Canadian Charter of Rights and Freedoms – Section 7 – Narcotic Control Act, s. 3(1) – Whether prohibiting possession of Cannabis (marihuana) for personal use under s. 3(1) of the Narcotic Control Act, R.S.C. 1985, c. N-1, by reason of the inclusion of this substance in s. 3 of the Schedule to the Act (now s. 1, Schedule II, Controlled Drugs and Substances Act, S.C. 1996, c. 19), infringes s. 7 of the Canadian Charter of Rights and Freedoms – If the answer is in the affirmative, is the infringement justified under s. 1 of the Charter? – Whether the prohibition is within the legislative competence of the Parliament of Canada as being a law enacted for the peace, order and good government of Canada pursuant to s. 91 of the Constitution Act, 1867; as being enacted pursuant to the criminal law power in s. 91(27) thereof; or otherwise.

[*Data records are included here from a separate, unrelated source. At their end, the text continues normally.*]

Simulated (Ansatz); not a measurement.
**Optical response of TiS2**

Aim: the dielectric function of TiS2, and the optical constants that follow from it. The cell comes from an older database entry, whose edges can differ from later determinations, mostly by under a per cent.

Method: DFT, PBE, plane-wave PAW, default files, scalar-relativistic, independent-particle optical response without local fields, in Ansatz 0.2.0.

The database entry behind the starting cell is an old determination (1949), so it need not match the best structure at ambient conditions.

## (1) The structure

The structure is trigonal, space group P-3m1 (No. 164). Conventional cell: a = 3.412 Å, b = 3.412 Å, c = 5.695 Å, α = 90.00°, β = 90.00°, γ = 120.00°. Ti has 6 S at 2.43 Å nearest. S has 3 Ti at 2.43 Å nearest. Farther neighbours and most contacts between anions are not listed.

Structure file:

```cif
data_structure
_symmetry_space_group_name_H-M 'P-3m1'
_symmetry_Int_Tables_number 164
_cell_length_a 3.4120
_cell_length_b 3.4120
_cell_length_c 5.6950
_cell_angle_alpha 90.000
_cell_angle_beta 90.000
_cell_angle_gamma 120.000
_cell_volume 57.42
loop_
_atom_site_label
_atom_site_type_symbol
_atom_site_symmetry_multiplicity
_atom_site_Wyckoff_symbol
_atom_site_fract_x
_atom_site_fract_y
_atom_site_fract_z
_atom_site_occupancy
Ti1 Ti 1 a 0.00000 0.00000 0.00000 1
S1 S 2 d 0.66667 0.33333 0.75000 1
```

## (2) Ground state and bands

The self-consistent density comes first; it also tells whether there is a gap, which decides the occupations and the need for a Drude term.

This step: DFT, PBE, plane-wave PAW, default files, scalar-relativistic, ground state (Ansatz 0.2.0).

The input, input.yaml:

The Appellant was convicted of possession of cannabis sativa, two counts of possession of cannabis sativa for the purpose of trafficking and one count of trafficking in cannabis sativa, contrary to the Narcotic Control Act. The Appellant challenged the constitutionality of the cannabis prohibitions in the Narcotic Control Act on the basis that they violated his rights under s. 7 of the Charter and that the regulation of marijuana was not within federal jurisdiction. He also argued that the Crown had failed to prove that the substances seized from him were prohibited narcotics as defined by the Act. An analyst called by the Crown testified that a substance certified as cannabis (marijuana) must contain two of four target cannabinoids and that it is not necessary that one of these be tetrahydrocannabinol (THC), the psychoactive ingredient in marijuana. The analyst could not say that the seized substances contained any THC. The trial judge dismissed the Appellants constitutional challenge and found that the Crown had proven the offences. The Appellants appeal from his convictions was dismissed.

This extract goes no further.